On Monday the European Union announced new sanctions on Pyongyang for developing nuclear weapons and ballistic missiles, while Russian President Vladimir Putin said his country was curtailing economic, scientific and other ties with North Korea in line with existing sanctions.
US Secretary of State Rex Tillerson said on Sunday that diplomatic efforts aimed at resolving the North Korean crisis "will continue until the first bomb drops."
His commitment to diplomacy came despite Mr Trump's tweeting several weeks ago his chief envoy was "wasting his time" trying to negotiate with North Korean leader Kim Jong-un, whom he derisively referred to as "Little Rocket Man".
North Korea's deputy UN ambassador called his country's nuclear and missile arsenal "a precious strategic asset that cannot be reversed or bartered for anything."
"Unless the hostile policy and the nuclear threat of the US is thoroughly eradicated, we will never put our nuclear weapons and ballistic rockets on the negotiating table under any circumstances," Mr Kim said.
He told the disarmament committee North Korea had hoped for a nuclear-free world.
Instead, Kim said, all nuclear states were accelerating the modernisation of their weapons and "reviving a nuclear arms race reminiscent of the Cold War era".
He noted that the nuclear weapon states, including the US, boycotted negotiations for the Treaty on the Prohibition of Nuclear Weapons that was approved in July by 122 countries at the UN.

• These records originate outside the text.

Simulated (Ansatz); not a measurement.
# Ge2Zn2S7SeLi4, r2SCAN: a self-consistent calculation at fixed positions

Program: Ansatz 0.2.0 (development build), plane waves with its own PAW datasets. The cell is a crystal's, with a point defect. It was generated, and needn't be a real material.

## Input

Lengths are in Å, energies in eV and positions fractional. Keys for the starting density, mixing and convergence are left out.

"[North Korea] consistently supports the total elimination of nuclear weapons and the efforts for denuclearisation of the entire world," he said, but added his country was "not in a position to accede to the treaty" as long as the US "constantly threatens and blackmails" Pyongyang.
On Tuesday, the US said it was not ruling out the possibility of "direct talks" with North Korea to resolve the crisis.
Deputy Secretary of State John J. Sullivan had the comments after a briefing with Japanese counterpart Shinsuke Sugiyama.